Petrich is pitching an idea for re-using some of the old 520 bridge pontoons to form a breakwater on the downtown waterfront to shield a new marina in the area of Pier 48, using the Washington Street landing as a base, after the Viaduct replacement project is complete. I thought it was a great idea; in fact, with a little digging, I found that it is one that has sprung up in the imaginations of several participants in an informal challenge called Re-think/Re-use to determine the fate of the old pontoons. Dave’s idea is modest in comparison; some of the designs call for Shilshole-scale marinas sheltered behind several of the old 520 spans.

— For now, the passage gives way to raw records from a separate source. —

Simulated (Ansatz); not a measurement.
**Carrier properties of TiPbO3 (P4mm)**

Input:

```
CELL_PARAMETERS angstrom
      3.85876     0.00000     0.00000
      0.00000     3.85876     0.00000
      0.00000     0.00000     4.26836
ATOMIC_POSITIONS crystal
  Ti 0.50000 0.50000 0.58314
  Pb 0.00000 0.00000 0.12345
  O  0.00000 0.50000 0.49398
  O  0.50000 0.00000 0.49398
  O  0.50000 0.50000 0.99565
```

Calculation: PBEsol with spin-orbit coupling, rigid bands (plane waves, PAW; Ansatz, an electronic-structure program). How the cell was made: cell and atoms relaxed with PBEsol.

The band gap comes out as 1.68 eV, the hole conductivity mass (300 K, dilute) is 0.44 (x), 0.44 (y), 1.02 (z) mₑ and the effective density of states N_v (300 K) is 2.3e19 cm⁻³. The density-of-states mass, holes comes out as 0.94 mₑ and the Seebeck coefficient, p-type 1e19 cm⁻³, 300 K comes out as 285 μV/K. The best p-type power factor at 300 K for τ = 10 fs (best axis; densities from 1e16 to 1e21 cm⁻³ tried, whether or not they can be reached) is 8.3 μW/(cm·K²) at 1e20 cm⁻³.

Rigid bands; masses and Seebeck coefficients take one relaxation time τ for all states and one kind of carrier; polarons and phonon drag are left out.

At this point, it seems unlikely that such a project will come to fruition (although Dave was also one of the original proponents for a deep-bore tunnel on the waterfront as a replacement for the Alaskan Way Viaduct; small ideas sometimes find their footing to grow into major initiatives). But as he and I were talking about the idea, I found myself thinking that it’s a pity that a city with so much to offer so close to the water, and with such a tremendous maritime heritage (and still a vital center for the marine trades) has such a terrible relationship with its own shoreline. Seattle is already a destination for larger cruising ships, a role that brings in thousands of tourists (and their hard-earned money) every summer. Why not smaller craft as well?

Life on Lake Union is as close as we have found here to the cosmopolitan marriage of cruising and culture other major cities manage to offer. Yet it’s a venue that is itself threatened both by the relative inaccessibility it holds for cruising boats and the regulatory environment that the city is attempting to construct in the name of saving it. Even if the former could be addressed by a new marina downtown, the latter seems likely to persist. The city’s original proposal to define and regulate as a “live-aboard” anyone spending more than four nights in a given week aboard their vessel has been scaled back sharply, but in it, and simultaneous efforts to otherwise restrict non-industrial waterfront uses, there is some indication as to the general direction in which local government is heading. And though the Puget Sound waterfront of the city is not favored with any terrific natural anchorages in the first place, it doesn’t matter much, because the city allows recreational anchorage in only one location, and that’s on Lake Washington. The red carpet is not exactly out for small-craft here.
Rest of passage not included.